I want to use a 20watt high power led to light up an amplifier rack in a car. Can I connect a 20watt high power led directly to +pos and -neg in the car? Do I need a driver?

Thanks in advance!

Below are the specs of the LED:


  • LED colour: white
  • Lens colour: clear
  • Viewing angle: 140°
  • Forward voltage [VF]: 13.5 - 15V DC
  • Forward current [IF]: 1400mA - 1800mA
  • Luminous intensity [IV]: 1000LM
  • Colour temperature: 5500K
  • Light diameter: 12mm
  • Back plate dimensions: 22.4 x 15.5mm
  • Back plate thickness: 2.5mm
  • Entire unit thickness: 6mm


supply-20-watt-high-power-led-diode.jpg
 
Two thoughts occur to me:

1. I would be very surprised if this item, tested in the real world with reliable equipment calibrated properly, actually takes 20w and/or actually produces 1000 lumens.

2. You're not planning on having this thing lit up while you're driving, are you?
 
I have used this item for my grade work, and I did actually driven them directly from the battery (no driver involved as you say). Two years since I began working with them, zero problems. I don't know if the output is really (or somewhere near) accurate...
 
Thanks for the reply. Nope....Won't be using when driving the car...only when stationary but the motor could be running so it could see a bit over 13 volts.

Not sure if it really produces that brightness. But assuming the specs of VF 13.5 - 15V DC and Forward current of 1400mA - 1800mA are correct. If I hook it up directly to pos and neg in the car which should fluctuate from 12-13.5 volts or so...would I see the max brightness at 12-13.5 volts or would I have to get closer to 15 volts to see max brightness?

Two thoughts occur to me:

1. I would be very surprised if this item, tested in the real world with reliable equipment calibrated properly, actually takes 20w and/or actually produces 1000 lumens.

2. You're not planning on having this thing lit up while you're driving, are you?
 
You can hook this up directly to the vehicle power.

You will have to be at max voltage to see max brightness. But a 20% change in brightness is barely perceptable.

1000 lm at 20W is not state of the art, and very believable for this part. State of the art is 1000 lm at 10W.

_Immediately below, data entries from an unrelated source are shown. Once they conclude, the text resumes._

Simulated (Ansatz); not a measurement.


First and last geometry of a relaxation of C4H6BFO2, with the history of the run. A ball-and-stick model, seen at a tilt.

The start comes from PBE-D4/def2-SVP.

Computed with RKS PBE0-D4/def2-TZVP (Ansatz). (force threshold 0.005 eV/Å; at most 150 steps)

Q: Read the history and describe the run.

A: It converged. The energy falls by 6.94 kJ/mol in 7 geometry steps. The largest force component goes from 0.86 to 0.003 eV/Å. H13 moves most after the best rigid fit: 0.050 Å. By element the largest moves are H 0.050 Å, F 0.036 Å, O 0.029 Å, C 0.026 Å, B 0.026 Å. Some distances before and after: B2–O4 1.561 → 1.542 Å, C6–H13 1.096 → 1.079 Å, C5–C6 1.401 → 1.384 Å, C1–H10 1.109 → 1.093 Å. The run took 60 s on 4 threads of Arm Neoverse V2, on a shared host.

You will need a substantial heatsink on this part to avoid overheating and destruction of the part. The smaller the heatsink, the more rapid the destruction. It could be anywhere from 10 seconds to 10 years. I would be looking for a heatsink with 40 square inches of surface area for operation in still air, half that in slow moving air, 1/4 or less in fast moving air. Heatsinks are often specified in C/W, or temperature rise in degrees C per watt of power dissipation. You probably want to plan on a temperature rise of no more than 50C. In reality it will be higher than you plan for. At 20W, that means you want no more than 2.5C/W at the minimum airflow you will see during operation. Note that 2.5C/W in still air takes around 40 sq-in of surface, as I originally said.

There are events which occur in vehicles that could potentially damage this device if it is not protected. When you turn off a large load, like the headlights, the alternator causes a surge in the supply voltage. In most cases this is not damaging, but in the worst case it could destroy your LED if it is connected when a 'load dump' event occurs. A proper driver will protect against this possibility.
 
Thank you very much for the reply! I really appreciate it. I will go ahead and try it out directly hooked up but will try to find a driver down the road.

Thanks again!
 
Maybe small power resistor might add a bit of insurance, heat sink this along with that led if u don't want to throw ur money in the garbage.